Well Integrity in Salt Cavern Hydrogen Storage
Abstract
:1. Introduction
2. Characteristics of Salt Formations
2.1. Geological Structure
2.2. Criteria for Selection a Suitable Salt Dome for UHS
2.2.1. Surface Characteristics
- Surface expansion: The wide expansion of the salt formation is a proof of the vastness of the salt area, which is a positive factor for storage. But in order to compare the surface expansion and salt outcrop in the basins, the depth and age of the feeding salt formation, the material of the upper layers, and the tectonic conditions of the regions should be considered [38,39,40,41,42,43].
- Lithology and structural condition of overburden rocks: The strength of overburden rocks is highly effective in preventing the ceiling collapse. Therefore, investigation on the structural condition of the overburden rock is of particular importance [43]. The strength properties of overburden rock layers are critical, especially when the ceiling is not a salt medium. The ceiling mechanical resilience relies directly on the characteristics of overburden formation (Figure 3). Although the intact salt roofs provide unlikely collapse, the weak roof causes failure and instability [44].

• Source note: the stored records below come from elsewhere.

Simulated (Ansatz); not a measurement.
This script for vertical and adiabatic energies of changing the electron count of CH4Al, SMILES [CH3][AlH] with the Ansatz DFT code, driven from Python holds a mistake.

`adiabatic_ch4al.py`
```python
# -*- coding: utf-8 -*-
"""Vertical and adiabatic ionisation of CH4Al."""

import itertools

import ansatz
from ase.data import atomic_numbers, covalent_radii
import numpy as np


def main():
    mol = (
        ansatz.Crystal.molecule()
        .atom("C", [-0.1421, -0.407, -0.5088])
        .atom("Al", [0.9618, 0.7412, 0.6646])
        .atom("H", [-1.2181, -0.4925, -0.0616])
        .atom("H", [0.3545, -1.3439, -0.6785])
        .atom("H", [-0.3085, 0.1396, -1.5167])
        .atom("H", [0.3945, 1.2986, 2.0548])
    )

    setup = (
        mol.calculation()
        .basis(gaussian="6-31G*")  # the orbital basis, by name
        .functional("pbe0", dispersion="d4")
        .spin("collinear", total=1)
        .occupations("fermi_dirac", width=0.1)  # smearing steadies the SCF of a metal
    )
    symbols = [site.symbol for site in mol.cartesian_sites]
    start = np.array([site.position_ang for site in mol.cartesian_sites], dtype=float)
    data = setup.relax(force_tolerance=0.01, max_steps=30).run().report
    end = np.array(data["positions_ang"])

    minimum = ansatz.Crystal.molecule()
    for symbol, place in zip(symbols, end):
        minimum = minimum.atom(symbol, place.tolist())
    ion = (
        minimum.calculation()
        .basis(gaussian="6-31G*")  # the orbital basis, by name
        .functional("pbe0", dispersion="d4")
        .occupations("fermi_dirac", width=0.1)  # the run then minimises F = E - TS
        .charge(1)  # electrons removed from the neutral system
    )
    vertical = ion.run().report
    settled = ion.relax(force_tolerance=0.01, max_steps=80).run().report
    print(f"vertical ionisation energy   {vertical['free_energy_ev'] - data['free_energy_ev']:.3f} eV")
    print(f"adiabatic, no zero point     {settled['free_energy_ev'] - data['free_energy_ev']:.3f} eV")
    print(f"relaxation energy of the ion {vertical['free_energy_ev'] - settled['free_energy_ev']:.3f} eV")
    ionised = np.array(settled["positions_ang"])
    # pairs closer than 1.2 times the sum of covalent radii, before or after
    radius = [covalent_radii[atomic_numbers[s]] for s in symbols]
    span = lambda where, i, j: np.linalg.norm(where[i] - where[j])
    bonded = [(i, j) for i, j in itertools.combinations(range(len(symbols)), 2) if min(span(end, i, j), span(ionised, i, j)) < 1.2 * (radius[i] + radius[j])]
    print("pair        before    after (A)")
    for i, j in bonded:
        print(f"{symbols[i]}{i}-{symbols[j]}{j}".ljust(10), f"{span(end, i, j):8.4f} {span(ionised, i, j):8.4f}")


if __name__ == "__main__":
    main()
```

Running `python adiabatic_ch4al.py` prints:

- Tectonics and seismicity: Considering that active tectonics can increase the rate of dome formation and rising salt, great care should be taken in selecting the salt dome. Proximity to active faults increases the risk of salt creep. Also, self-doming and rising salt increase the creep intensity [43].
2.2.2. Subsurface Characteristics
- Diapirism: The rate of activity and rising of salt in salt domes has a direct influence on cavern stability. The diapirism process is generally grouped into three stages: reactive, active, and passive. In the passive stage, there is an outcrop of dome salt on the surface of the earth, and in active or reactive diapirism, there are no traces of dome salt on the surface of the earth.
- The best way for storage is to construct a cavern in reactive diapirs. Among active and passive diapirs, the cavern location should be selected according to the rise of salt, volume of salt, surface and subsurface conditions of salt, and their geometric shape. The morphological characteristics of diapirs are directly related to their activity level. The more the activity of the salt dome, the more height and slope of the dome walls. Therefore, salt domes with high height and steep vertical walls definitely have more activity [43].
- Thickness: The thickness and expansion of the salt dome are critical factors that determine the cavern geometric shape. Large caverns are usually formed in salts with a thickness of 150 to 400 m. Of course, solution mining can also be conducted in lower thicknesses between 60 and 100 m, but the created caverns have a smaller volume [43].
- Depth: The depth of salt dome has a significant effect on determining the maximum operating pressure (MOP). MOP has a direct relation to the ultimate storage capacity of the cavern. As the depth increases, the MOP increases which is not desirable. Also, by constructing a cavern at a shallow depth, the minimum operating pressure can be reduced. Nevertheless, by reducing the depth, the MOP also reduces. The construction depth of UHS caverns in salt domes is commonly between 500 m and 1500 m [38]. In salt layers, caverns are more compact and located at shallower depths (around 500 m to 650 m).
- Discontinuities and faults: discontinuities and faults form weak zones, e.g., cracks and joints, in the upper layers through which salt can rise and form domes. Moreover, the storage efficiency can be affected as those discontinuities form potential paths for H2 leakage. Active and large faults have a negative effect on the selection of salt domes [43].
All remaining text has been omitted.